Thread: -Wformat-signedness

-Wformat-signedness

From

Thomas Munro

Date:

29 October 2020, 21:37:07

Hi hackers,

There're probably mostly harmless, being mostly error and debug
messages and the like, and considering that eg OID parsing tolerates
negative numbers when reading them back in, but for what it's worth:
GCC complains about many %d vs %u type mixups if you build with
$SUBJECT.

Re: -Wformat-signedness

From

Peter Eisentraut

Date:

09 November 2020, 15:02:01

On 2020-10-29 22:37, Thomas Munro wrote:
> There're probably mostly harmless, being mostly error and debug
> messages and the like, and considering that eg OID parsing tolerates
> negative numbers when reading them back in, but for what it's worth:
> GCC complains about many %d vs %u type mixups if you build with
> $SUBJECT.

I had looked into this some time ago.  I have dusted off my patch again. 
The attached version fixes all warnings for me.

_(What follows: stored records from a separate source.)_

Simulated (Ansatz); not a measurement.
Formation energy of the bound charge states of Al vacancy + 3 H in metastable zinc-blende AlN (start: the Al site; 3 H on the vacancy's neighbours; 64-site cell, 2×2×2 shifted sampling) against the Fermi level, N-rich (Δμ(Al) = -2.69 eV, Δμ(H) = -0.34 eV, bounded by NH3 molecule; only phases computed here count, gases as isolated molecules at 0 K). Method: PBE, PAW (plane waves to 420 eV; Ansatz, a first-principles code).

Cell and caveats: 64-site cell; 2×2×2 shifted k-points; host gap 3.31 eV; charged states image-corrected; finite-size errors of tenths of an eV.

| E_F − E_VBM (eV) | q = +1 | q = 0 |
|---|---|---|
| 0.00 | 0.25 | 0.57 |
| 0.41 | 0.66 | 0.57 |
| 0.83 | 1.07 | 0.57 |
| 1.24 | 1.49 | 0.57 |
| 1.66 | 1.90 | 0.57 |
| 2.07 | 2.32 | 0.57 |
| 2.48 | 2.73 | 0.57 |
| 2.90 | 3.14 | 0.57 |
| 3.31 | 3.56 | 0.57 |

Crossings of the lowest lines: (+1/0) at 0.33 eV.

The following are the main categories of issues:

1. enums are unsigned by default in gcc, so all those internal error 
messages "unrecognized blah kind: %d" need to be changed to %u.

I have split that into its own patch since it's easily separable.  All 
the remaining issues are in one patch.

2. Various trickery at the boundary of internal counters that are 
unsigned and external functions or views using signed types.  These need 
another look.

3. Various messages print signed values using %x formats, which need to 
be unsigned.  These might also need another look.

4. Issues with constants being signed by default.  For example, things 
like elog(ERROR, "foo is %u but should be %u", somevar, 55) warns 
because of the constant.  Should be changed to something like 55U for 
symmetry, or change the %u to %d.  This also reaches into genbki 
territory with all the OID constants being generated.

5. Some "surprising" but correct C behavior.  For example, unsigned 
short is promoted to int (not unsigned int) in variable arguments, so 
needs a %d format.

6. Finally, a bunch of uses were just plain wrong and should be corrected.

I haven't found anything that is a really serious bug, but I imagine you 
could run into trouble in various ways when you exceed the INT_MAX 
value.  But then again, if you use up INT_MAX WAL timelines, you 
probably have other problems. ;-)

Attachment

Re: -Wformat-signedness

From

Tom Lane

Date:

09 November 2020, 15:25:24

Peter Eisentraut <peter.eisentraut@enterprisedb.com> writes:
> 1. enums are unsigned by default in gcc, so all those internal error 
> messages "unrecognized blah kind: %d" need to be changed to %u.

Do we have reason to think that that is true in every C compiler?
My own preference for this would be to leave the messages as-is
and add explicit "(int)" casts to the arguments.  There are some
fraction of these that are like that already.

            regards, tom lane

Re: -Wformat-signedness

From

Thomas Munro

Date:

09 November 2020, 22:43:26

On Tue, Nov 10, 2020 at 4:25 AM Tom Lane <tgl@sss.pgh.pa.us> wrote:
> Peter Eisentraut <peter.eisentraut@enterprisedb.com> writes:
> > 1. enums are unsigned by default in gcc, so all those internal error
> > messages "unrecognized blah kind: %d" need to be changed to %u.
>
> Do we have reason to think that that is true in every C compiler?
> My own preference for this would be to leave the messages as-is
> and add explicit "(int)" casts to the arguments.  There are some
> fraction of these that are like that already.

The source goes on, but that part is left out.